US Designates Non-Existent Cartel as a ‘Foreign Terrorist Organization’ To Justify Attacks on Venezuela

The US State Department on Monday formally designated the Cartel de los Soles, or Cartel of the Suns, a group that doesn’t actually exist, as a “Foreign Terrorist Organization,” providing a pretext for a potential attack on Venezuela.

The term “Cartel of the Suns” was first used in the 1990s to describe two Venezuelan military generals with sun insignias on their uniforms who were involved in cocaine trafficking. According to a 60 Minutes report that aired in 1993, one of the generals was working with the CIA at the time.

Today, the term is used to describe a loose network of Venezuelan military and government officials allegedly involved in drug trafficking, but the Cartel of the Suns doesn’t actually exist as a structured organization.

According to InSight Crime, a think tank that receives grants from the State Department’s Bureau of Western Hemisphere Affairs, recent US sanctions mischaracterized the Cartel of the Suns, which InSight described as “a system of corruption wherein military and political officials profit by working with drug traffickers.”

Despite the reality, the US is now calling the Cartel of the Suns a terrorist organization and claims that Venezuelan President Nicolas Maduro is its leader, a push being led by Secretary of State Marco Rubio, who has long sought regime change in Caracas.

Venezuelan President Nicolas Maduro (photo via Venezuela’s Presidential Press Office)

President Trump has claimed that the terror designation would allow him to target Maduro or his assets, but any US attack on Venezuela would be illegal without congressional authorization. Secretary of War Pete Hegseth said in an interview last week that the designation gives the Pentagon “new options” to go after the “cartel,” meaning the Venezuelan government.

The real allegation against Venezuelan President Nicolas Maduro, according to InSight Crime, is that he allows lower-level officials to profit from the drug trade to keep them content. InSight said that the Venezuelan officials aren’t necessarily directing drug shipments but rather use their “positions to protect traffickers from arrest and ensure that shipments pass through a territory.”

For his part, Maduro and his government strongly deny the allegations, pointing to their recent operations targeting cocaine shipments. The Venezuelan government on Monday rejected the US designation and said that it was meant to justify a regime change war.

“Venezuela categorically, firmly and absolutely rejects the new and ridiculous fabrication of the secretary of the US Department of State Marco Rubio, who designates the non-existent Cartel of the Suns as a terrorist organization, thus reviving an infamous and vile lie to justify an illegitimate and illegal intervention against Venezuela under the classic US regime-change formula,” said a statement from Venezuelan Foreign Minister Yvan Gil.
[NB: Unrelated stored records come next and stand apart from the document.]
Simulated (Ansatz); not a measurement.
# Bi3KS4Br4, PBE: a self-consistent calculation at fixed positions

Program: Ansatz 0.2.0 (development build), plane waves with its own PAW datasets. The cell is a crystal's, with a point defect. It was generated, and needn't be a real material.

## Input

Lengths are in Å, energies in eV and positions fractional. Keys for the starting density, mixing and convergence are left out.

Gil urged the US “to correct this erratic policy of aggressions and threats, forcefully rejected by the American people themselves, which harms the development of Caribbean nations and does nothing to contribute to a true and genuine fight against illicit drug trafficking.”

While Venezuela neighbors Colombia, where most of the world’s cocaine is produced, very little of the cocaine that arrives in the US transits through the country. Venezuela is also not a producer or a transit point for fentanyl, which has caused the most overdose deaths in the US in recent years.